The spiritual gifts of unrequited love.

I’ve talked about the emotional availability of someone we fall in love with being absolutely fundamental to whether we are attuning ourselves to happiness or setting ourselves up for pain, but I wanted to say more about why unrequited love can be such a destructive force in our lives – if we allow it to be.

Unrequited love in the extreme can reduce us to shadows of our true selves.  Love is one of life’s greatest teachers and mysteries, but it’s almost as though we become obsessed with cracking the code of love itself when someone doesn’t love us back.  We can decide that there is something horribly wrong with us and if only we knew what it was we could put it right and they would wake up and realise that they couldn’t spend another day without us.  We turn on ourselves and start hacking away at who we are, determined to carve out of the marble of our being an image that they will find irresistible.  The more we set about ourselves, the more we turn into shadows and wraiths, robbing ourselves of our true power that we would, in our madness, exchange for a moment of their attention.

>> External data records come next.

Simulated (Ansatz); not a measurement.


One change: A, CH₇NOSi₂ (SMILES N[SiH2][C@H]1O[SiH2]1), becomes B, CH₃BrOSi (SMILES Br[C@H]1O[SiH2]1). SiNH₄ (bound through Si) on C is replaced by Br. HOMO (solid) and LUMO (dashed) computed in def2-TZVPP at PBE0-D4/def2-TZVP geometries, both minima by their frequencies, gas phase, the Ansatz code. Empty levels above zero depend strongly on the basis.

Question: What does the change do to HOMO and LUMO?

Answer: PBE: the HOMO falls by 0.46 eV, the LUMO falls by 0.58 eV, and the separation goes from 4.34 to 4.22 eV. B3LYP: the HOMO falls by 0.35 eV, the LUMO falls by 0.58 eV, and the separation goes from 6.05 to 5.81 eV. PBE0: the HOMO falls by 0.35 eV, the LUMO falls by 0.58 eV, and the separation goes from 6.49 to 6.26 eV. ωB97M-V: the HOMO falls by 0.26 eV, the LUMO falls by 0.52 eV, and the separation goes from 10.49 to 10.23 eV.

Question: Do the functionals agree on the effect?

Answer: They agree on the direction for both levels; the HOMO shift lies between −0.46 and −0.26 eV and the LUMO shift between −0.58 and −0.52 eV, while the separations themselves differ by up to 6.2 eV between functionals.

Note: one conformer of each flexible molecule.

The irony is, unrequited love actually has very little to do with the other person at all.  We might be obsessed by them, but we’ve put them up on a pedestal and we aren’t relating to who they truly are.  We have turned them into an object of worship, a false idol.  As long as we aren’t actually with them, we can weave our own powerful myths about who they are and of how perfect everything would be if we were with them.

Part of the power of the spell that unrequited love casts is that, because it all takes place in our world of fantasy, it can beat reality hands down.  In real relationships, people argue.  You plan a passionate evening of romance and lust and they fall asleep dribbling on the sofa.  In your world of fantasy with this incredible love object, that would never happen.  Real life cannot live up to fantasy and myth.  So if someone came along who was actually really good for you whilst you were under the spell cast by this other person, you’d push them away – that is, if you even noticed them.

Unrequited love is actually a form of addiction.  We get lost in longing and it’s that feeling of longing that we mistake for love.  It becomes habitual, part of who we are and how we experience life.  It lurks behind everything and taints every moment of joy and happiness that could be ours if only we were brave enough to root it out.
From a quantum creating perspective, the more we allow ourselves to fall under the spell of unrequited love, the more we vibrate with unfulfilled longing, and the more the universe will mirror that and send us more of the same.

As unrequited love is such a major way of leaking power, even though we might recognise its dangers, we can also convince ourselves that we can’t get out of that awful state unless someone rescues us.  Someone had better come along and hit us over the head, throw us over their shoulder and carry us back out to sanity.  But that wouldn’t do any good at all because we’d flop around like wilted flowers, murmuring ‘But I love him/her’ until they got frustrated with us and left us by the roadside.

From a spiritual perspective it might be that we have a ‘past life’ connection with that person or loved them in another life so that in this life they feel incredibly familiar. Clinging onto a past life experience can block our souls growth in this life.

We have to rescue ourselves, claim our own power back, snap ourselves out of the spell that’s been cast.  That begins by us recognising that we have fallen into a state of negative enchantment and being willing to do whatever it takes to break it.  That way, we set ourselves free to go on and attract real love.  If you look back once the spell is broken you’ll see the most astonishing sight.  Where you might have seen a God or Goddess, you’ll see an ordinary person.  If you could see through the eyes of your soul, you might see another soul who came along at the perfect time to allow you to experience what it’s like when you give away your power.  You may even send them a silent blessing for giving you such a wonderful gift – that is, just before you turn away and go and get on with your own life once more and manifest the real love you deserve.

Loads of love,
Michele x

One thought on “The spiritual gifts of unrequited love.

  1. This is so beautiful. You completely captured the breadth and depth of what unrequited love feels like. It is truly a journey, like a trio of magi; the soul, the ego, and the higher self. Along this dark path, we all walk together, each of these parts contributing to solve the nagging question of this objection of affection versus the self. The soul presents the question, the ego jumps in with lots of possibilities, and finally our higher self (once reflecting upon the soul and ego’s contributions) weighs the answers with what ultimately feels authentic, usually arriving at the idea of surrender and letting go. I’ve bookmarked your article and will probably refer to it often. Thank you for writing and sharing this.